Community Articles

Find and share helpful community-sourced technical articles.
Labels (1)
avatar
Super Guru

Objectives

Upon completion of this tutorial, you should have a 3 node cluster of NiFi running on CentOs 7.2 using Vagrant and VirtualBox.

Prerequisites

  • You should already have installed VirtualBox 5.1.x. Read more here: VirtualBox
  • You should already have installed Vagrant 1.8.6. Read more here: Vagrant

    NOTE: Version 1.8.6 fixes an annoying bug with permissions of the authorized_keys file and SSH. I highly recommend you upgrade to 1.8.6.
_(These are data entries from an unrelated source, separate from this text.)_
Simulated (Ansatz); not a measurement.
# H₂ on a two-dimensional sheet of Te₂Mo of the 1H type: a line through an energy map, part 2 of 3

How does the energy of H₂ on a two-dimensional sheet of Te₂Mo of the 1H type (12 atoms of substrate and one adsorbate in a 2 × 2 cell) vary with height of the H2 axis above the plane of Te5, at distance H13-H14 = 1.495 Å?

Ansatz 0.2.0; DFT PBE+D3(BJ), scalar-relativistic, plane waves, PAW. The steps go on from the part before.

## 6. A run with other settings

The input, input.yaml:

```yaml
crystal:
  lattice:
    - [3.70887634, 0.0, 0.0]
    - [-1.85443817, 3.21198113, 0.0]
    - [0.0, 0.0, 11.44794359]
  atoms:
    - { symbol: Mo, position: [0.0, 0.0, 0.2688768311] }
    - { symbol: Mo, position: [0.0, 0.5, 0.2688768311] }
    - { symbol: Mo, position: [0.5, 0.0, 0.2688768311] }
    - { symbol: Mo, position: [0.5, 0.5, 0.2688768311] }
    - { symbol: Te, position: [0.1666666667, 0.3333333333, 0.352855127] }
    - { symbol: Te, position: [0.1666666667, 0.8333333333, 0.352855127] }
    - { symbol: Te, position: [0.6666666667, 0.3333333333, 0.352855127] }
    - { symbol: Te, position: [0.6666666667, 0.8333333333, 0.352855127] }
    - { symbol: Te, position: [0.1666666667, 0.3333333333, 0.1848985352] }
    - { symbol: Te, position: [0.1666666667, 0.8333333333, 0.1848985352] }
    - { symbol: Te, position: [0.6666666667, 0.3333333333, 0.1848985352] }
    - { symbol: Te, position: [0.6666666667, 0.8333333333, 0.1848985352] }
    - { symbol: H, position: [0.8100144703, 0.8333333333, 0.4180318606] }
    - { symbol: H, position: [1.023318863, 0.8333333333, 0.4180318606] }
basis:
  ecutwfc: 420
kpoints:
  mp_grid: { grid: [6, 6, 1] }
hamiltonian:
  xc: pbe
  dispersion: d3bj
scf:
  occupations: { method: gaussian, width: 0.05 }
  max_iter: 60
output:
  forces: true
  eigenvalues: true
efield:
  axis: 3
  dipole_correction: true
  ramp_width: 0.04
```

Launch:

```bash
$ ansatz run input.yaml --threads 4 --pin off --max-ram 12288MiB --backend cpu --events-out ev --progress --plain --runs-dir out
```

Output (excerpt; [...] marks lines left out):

  • You should already have installed the vagrant-vbguest plugin. This plugin will keep the VirtualBox Guest Additions software current as you upgrade your kernel and/or VirtualBox versions. Read more here: Vagrant vbguest plugin
  • You should already have installed the vagrant-hostmanager plugin. This plugin will automatically manage the /etc/hosts file on your local mac and in your virtual machines. Read more here: Vagrant hostmanager plugin

Scope

This tutorial was tested in the following environment:

  • Mac OS X 10.11.6 (El Capitan)
  • VirtualBox 5.1.6
  • Vagrant 1.8.6
  • vagrant-vbguest plugin 0.13.0
  • vagrant-hostnamanger plugin 1.8.5
  • Apache NiFi 1.0.0

Steps

Create Vagrant project directory

Before we get started, determine where you want to keep your Vagrant project files. Each Vagrant project should have its own directory. I keep my Vagrant projects in my ~/Development/Vagrant directory. You should also use a helpful name for each Vagrant project directory you create.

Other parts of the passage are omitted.